Dylan Says Go Straight On
Dylan Cloud Can’t Honestly Be Like That…Can He?
This is the story of a song.
Wrote some lyrics—didn’t take very long.
And they sound so good in paragraphs. And then we absolutely dug’ em.
When they try.
Yeah.
Dylan Cloud dropped a single. “Straight On” is a genre-bridging track. It inherited some fuzz from funk. Some of its edges got sharpened, then scraped jagged, from stripped-back punk. He threw some wit into it that he stole from the garages of rock duos with cheap cleverness. Then he glued it together with some get-up-and-groove from reggae. Over the top he poured some noise from his metal side. Then, because I don’t think that a rock and roll musician can escape Robert Johnson (and Dylan leaned into it on purpose), “Straight On” has more’n a little mud and dust from the delta blues mussing it around the edges.
Taken altogether, “Straight On” is the kind of track that, if you wanted to, you could use it as a history lesson, and learn something about what rock and roll is, if you can figure out what rock and roll is, which I haven’t yet.
At the same time, like all the best tracks like that, you can forget about the analysis and just bop along to it without thinking about anything at all.
Garage Rock Could Not Have Been Invented in Spain
Rock and roll needs a swift kick in the pants every now and then. The most dramatic example of same is U2: a punk band who got too much money and turned into…well, into U2. Nothing else like them, and some of us aren’t sorry.
A zeitgeist evolves when artistic types get the resources to “realize their vision.” That zeitgeist can be discouraging to talented musicians starting their careers without much in the way of, like, cash. That production-value sound can suggest a bar of entry too high for your just-trying-to-get-by starting out musician.
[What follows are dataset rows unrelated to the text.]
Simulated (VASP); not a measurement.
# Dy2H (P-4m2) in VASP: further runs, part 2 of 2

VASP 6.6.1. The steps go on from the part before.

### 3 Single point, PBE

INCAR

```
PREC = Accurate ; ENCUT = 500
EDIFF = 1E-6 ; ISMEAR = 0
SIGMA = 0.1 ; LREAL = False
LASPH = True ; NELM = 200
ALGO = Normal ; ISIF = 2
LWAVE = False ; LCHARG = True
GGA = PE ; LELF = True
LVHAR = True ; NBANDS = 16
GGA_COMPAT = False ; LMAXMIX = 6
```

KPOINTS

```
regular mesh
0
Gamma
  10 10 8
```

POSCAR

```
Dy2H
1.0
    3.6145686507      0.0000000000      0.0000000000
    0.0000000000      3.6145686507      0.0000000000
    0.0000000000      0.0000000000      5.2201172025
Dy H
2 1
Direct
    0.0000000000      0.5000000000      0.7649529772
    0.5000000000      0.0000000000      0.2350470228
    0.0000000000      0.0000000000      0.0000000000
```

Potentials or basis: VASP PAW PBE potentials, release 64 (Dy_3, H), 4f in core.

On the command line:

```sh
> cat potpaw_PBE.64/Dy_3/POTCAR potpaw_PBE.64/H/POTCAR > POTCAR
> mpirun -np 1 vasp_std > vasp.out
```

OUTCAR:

In that zeitgeist, Dylan did what young musicians have been doing since the beginning of music: inventing garage rock.
Garage rock may have a specific sound. It MAY. I think that the “garage rock” sound is an illusion. It’s a lame box to put a sound in. It’s a far less lame box, though, to store an ethos. That ethos being one invented by literally any band who, at the beginning of their careers, needs cheap rehearsing and recording space.
A garage is a symbol, in this case. It’s a symbol for figuring out how to make good with the tools you’ve got. The reality is that Dylan couldn’t actually invent garage rock. There aren’t a lot of garages in Barcelona, he says.
The idea is the same, though. Limited resources, when used with cleverness, create cool stuff.
An Evolved Couch Jam
In this way, you can’t quite call “Straight On” the bastard love child of the work of Robert Johnson, The Black Keys, and the Queens of the Stone Age…but you almost can. Dylan heard that, since he was playing by himself, Robert Johnson figured out how to play his guitar so it sounded like two guitars—so Dylan did too.